The chorus is growing louder that an oil severance tax must be part of the budget solution. Proponents of the tax on extracting oil from the ground or from under the sea echo the same refrain that California is the only oil producing state that does not levy such a tax. What supporters of the tax fail to mention is that oil production is already heavily taxed in California. Adding an oil severance tax would zoom California oil producers to the top of the tax chart by a significant degree and that has consequences.

Oil companies in the Golden State pay corporate income taxes, property taxes and sales taxes on their business. Not all oil producing states assess all these taxes, nor are the tax rates the same as high income, high sales and high corporate tax California.

A year ago, the Law and Economics Consulting Group (LECG) was hired to project the results of a 9.9% severance tax proposed by Governor Arnold Schwarzenegger. Dr. Jose Alberro, an expert on petroleum and valuation and Dr. William Hamm, former state Legislative Analyst conducted the study. It is true that the sponsors of the study were members of the oil industry, but the authors noted they were given complete control of the report and that the report’s conclusions are the product of independent analysis. Anyone can challenge the report’s findings but the report makes some straight forward, common sense conclusions.

According to LEGC, taxes on California oil producers rank sixth of the top ten oil producing states as can be seen in the chart below.
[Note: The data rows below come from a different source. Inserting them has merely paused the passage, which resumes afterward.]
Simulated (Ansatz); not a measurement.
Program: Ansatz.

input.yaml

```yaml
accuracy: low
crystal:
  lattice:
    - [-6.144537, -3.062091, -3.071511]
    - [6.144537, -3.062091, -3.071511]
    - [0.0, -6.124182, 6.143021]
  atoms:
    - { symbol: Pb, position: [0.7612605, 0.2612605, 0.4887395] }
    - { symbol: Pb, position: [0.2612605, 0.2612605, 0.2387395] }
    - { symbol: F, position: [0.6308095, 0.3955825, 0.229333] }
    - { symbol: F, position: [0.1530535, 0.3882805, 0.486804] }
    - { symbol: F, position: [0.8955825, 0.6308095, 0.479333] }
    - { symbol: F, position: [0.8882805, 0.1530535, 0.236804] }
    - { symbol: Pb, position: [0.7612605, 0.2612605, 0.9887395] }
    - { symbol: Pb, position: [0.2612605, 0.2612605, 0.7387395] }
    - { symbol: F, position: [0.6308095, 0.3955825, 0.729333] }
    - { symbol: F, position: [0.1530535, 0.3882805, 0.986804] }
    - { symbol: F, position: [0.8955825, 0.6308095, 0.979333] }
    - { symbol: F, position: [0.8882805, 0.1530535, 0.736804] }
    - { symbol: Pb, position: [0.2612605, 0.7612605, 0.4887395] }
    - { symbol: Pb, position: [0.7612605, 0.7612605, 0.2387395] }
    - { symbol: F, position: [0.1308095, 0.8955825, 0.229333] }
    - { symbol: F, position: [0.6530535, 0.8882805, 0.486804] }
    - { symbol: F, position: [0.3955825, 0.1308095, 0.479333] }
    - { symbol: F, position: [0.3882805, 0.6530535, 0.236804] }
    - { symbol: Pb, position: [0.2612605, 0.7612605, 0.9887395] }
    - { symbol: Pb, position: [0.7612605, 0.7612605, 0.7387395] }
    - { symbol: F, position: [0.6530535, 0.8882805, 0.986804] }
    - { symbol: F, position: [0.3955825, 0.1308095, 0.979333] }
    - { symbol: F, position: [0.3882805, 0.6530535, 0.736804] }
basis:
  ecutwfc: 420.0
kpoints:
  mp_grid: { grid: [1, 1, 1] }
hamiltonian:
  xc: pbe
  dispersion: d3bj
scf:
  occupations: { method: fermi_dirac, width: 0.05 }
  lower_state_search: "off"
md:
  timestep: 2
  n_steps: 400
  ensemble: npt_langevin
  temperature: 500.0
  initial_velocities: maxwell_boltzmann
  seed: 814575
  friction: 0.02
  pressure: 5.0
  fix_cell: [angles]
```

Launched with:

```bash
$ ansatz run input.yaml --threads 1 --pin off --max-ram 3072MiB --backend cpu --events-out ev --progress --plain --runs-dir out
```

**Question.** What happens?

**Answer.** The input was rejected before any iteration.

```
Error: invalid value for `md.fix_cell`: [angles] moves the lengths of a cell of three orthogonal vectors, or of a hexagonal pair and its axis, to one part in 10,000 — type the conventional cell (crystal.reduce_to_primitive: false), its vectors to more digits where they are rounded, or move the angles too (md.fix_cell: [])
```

But, add an oil severance tax of 9.9%, which is the tax rate most often cited by the severance tax supporters, and California oil producers immediately jump to number one by a significant margin.

Raising the tax on oil producers has many consequences. The tax expense will likely be passed on to consumers at the pump. The cost of production may slow or eliminate some wells. That means Californians will have to import more oil. Jobs would be cut so the oil companies have the revenue to pay their tax bills.

It should also be noted that California oil production has dropped nearly 50-percent in the past 25 years and that California produces mostly heavy crude oil, which is more expensive to extract. Discouraging higher taxes may encourage some producers to cap their wells.

One proposal to establish an oil severance tax actually just amended its proposed tax rate upward to 12.5%. Assemblyman Alberto Torrico’s AB 656 also purports to have remedies to counter any attempt to increase costs at the pump for consumers.

This measure forbids oil companies from passing on the tax increase. If it is suspected that the companies have passed the cost along the bill says they will be “investigated.”

Let’s assume for a minute that it is even economically possible to prohibit passing on costs. Torrico figures the oil companies are rich enough to pay the new tax. While his bill attempts to exempt small producers, it will be more than big oil that will be caught in the tax trap. If oil companies cannot pass on the tax they will likely cut back on production or eliminate jobs. Suppliers to the oil companies from hardware to food services will also feel the effect.

There’s another interesting item in AB 656. Borrowing a trick from Congress, the bill exempts government from its provisions. The bill states that oil production owned by political subdivisions of the state are not subject to the tax. The idea that government gets a break that the private sector doesn’t is galling.

Besides being more competitive to sell its oil, the public sector does not have to worry about trimming back the work force to make ends meet.

Torrico’s bill also calls for the tax revenue to be deposited in a fund for higher education. Putting more mandates on the funds collected by the state is bad public policy and relying on what most agree is a diminishing resource is no way to fund an on-going expense like higher education. However, that is a discussion for another column.

If the oil severance tax idea were all about putting California on an even field with other states, then raising a severance tax would come with some proposed reductions in other taxes the companies pay. In fact, the opposite is occurring. With the various severance tax proposals that are circulating, if passed, California oil producers would be paying among the highest sales tax, corporation tax and severance tax.

And, it should be noted that some of the same people who support an oil severance tax also want to increase property taxes on commercial property.

The efforts to create a California oil severance tax is all about increasing revenue with little regard for the damage such a tax increase will do to the California economy.